So apparently some people believe New Agers believe in no God (which I dealt with). We do. Some people believe we worship Satan (which I’m not even going to dignify with a full blog). We don’t. And then some people believe New Agers are a bunch of polytheists worshiping an insane number of gods. This is incorrect…but at least I understand where they get this from.

Let me start with a comparison. Catholics worship only one God. That is a given. But they pray to a whole mess of Angels and Saints. Why? Because if you believe in angels,  archangels and saints, you believe that God does use intermediaries that can specialize in certain skills for certain needs and certain problems. Why? Because sometimes grasping the infinite concept of God is a bit much for our brain, especially when we’re under stress…i.e., when we’re praying for help. It is a great help to be able to see an intermediary, someone that looks more human, is more relatable and can be more understanding of what our problems are. Yes, we can pray directly to God, and should, but should you need something more relatable in a time of need you have saints and angels to pray to. (And I apologize if I didn’t get the exact details of Catholic dogma, I did try to be correct in the broad strokes).
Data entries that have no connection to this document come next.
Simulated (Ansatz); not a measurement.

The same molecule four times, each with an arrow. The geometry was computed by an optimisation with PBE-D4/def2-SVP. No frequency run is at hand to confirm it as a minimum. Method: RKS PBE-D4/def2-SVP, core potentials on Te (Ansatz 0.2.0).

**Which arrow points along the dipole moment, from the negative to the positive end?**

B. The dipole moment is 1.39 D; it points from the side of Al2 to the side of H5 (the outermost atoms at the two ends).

Now over to New Agers. Pretty much the same thing with us. We believe in angels and saints. We believe that a Saint from any religion can help us because they have reached a level of enlightenment much higher than the average person at present and will not care about such petty things as what name you attribute to God. If you call on them they will come, be you Catholic, Protestant, Buddhist, agnostic or New Ager. It doesn’t matter, you called for help they will come and do what they can (understand however it’s more of a whispering in your ear to see the opportunities to earn what you want or to get out of the situation you want to get out of, or at least to calm or strengthen you as the situation and request may call for). (More along the lines of what you saw in the movie City of Angels than in It’s A Wonderful Life).

However, New Agers don’t just call on saints and angels. We tend to have a much wider base of enlightened souls to call upon. And I don’t just mean Buddha, Krishna, Christ and Lao-Tzu. No we tend to take a lot of the old Pagan deities as well. Do we actually believe in the stories of Mount Olympus or of the Vedas? Not really. But we do believe that there was likely some enlightened soul behind that story, a truth that gave birth to the myth, and that is the person we’re calling upon. Further, I know some New Agers call up figures who were clearly fictional (I’m not going to name names so as not to embarrass anyone). Are they asking for help from no one and getting no help because they didn’t use the right name? No. New Agers tend to believe that the Heaven and all its beings are bright enough to know what we’re asking for even if we get the name wrong. There really was no Saint Christopher in history, but I’m sure some angel or enlightened being who did specialize in helping those in need of protection or guidance during journeys responded to all the calls for Saint Christopher…and if this enlightened being ever needed to reveal itself to someone (an exceedingly rare experience, but moments of revelation are not completely unheard of) it might even identify itself with that name just so as to help the person it was coming to understand what it was there for.   Now in a lot of cases we do refer to the enlightened souls as deities or gods, but more out of respect for the other religions we took them from, not because we really equate them with God.  Although you might hear a New Ager use the term Ascended Master as a catch all for all of these enlightened souls.

So do we call upon a lot of saints, angels, and gods (lower case g…who were likely just enlightened souls from very long ago) for help, and pray to them? Yes we do. But we don’t worship them. No. We understand that they are intermediaries who can better understand our problems and what me may need (although honestly angels are a bit detached as well—absolutely no understanding of how time works, if you’re praying to angels for help be sure to be very specific in terms of when and where). I think it’s safe to say that most New Agers believe there is only one God who uses a very large task force of intermediaries to help us.